Legislation now requires social landlords to ballot members on mergers
Social landlords in Scotland will be required to ballot tenants when entering into a merger by the end of this month.
Landlords wanting to enter a "group structure" or "constitutional partnership" – two forms of merger – where the organisation keeps its name and chief executive, will be subject to the ballot procedure.
Currently when an association wants to become a subsidiary in a group structure arrangement, a landlord is only required to ballot the members of an association.
Tenants can become members of an association by paying a nominal fee such as £1.
Under the new legislation, which comes into force on 20 November 2014, landlords will be required to ballot their tenants before they become subsidiaries in group structures.
The Glasgow and West of Scotland Forum of Housing Association lobbied hard to MSPs for the measure to be inserted into the Housing (Scotland) Act 2014, which received royal assent in August.

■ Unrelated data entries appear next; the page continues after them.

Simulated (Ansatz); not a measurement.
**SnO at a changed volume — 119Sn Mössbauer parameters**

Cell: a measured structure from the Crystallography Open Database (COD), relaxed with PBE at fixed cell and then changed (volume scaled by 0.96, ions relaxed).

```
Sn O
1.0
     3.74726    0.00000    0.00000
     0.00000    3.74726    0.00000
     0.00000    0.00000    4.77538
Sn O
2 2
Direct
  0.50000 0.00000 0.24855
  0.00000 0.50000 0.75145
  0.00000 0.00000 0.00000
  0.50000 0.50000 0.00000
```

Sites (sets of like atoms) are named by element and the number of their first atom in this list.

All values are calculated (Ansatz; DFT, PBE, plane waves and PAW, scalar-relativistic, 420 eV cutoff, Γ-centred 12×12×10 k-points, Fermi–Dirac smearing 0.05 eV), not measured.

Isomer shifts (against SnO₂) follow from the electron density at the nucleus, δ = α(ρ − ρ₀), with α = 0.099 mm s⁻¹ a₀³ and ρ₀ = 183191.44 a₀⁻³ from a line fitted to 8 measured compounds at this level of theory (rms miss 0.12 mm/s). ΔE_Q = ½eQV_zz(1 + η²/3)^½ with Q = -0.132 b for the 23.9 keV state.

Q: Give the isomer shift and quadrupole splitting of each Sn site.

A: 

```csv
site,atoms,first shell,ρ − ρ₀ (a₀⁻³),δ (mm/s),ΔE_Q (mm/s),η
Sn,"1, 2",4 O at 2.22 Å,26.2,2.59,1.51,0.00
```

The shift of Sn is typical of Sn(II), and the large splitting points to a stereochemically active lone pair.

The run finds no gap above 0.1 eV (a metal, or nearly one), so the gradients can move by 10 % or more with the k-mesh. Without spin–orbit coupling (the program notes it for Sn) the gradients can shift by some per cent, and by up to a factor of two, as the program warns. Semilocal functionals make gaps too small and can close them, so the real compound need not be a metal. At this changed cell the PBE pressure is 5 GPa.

The government agreed to insert the measure into the Act following concern about the trend of larger landlords taking over smaller, community-based housing associations.
Social landlords that have asked for permission from the Scottish Housing Regulator to enter into a group structure before 20 November will be exempt from the new requirements.
A spokesperson for the Scottish Housing Regulator said: ‘We have communicated this position directly to the registered social landlords which we know may be affected by this provision.”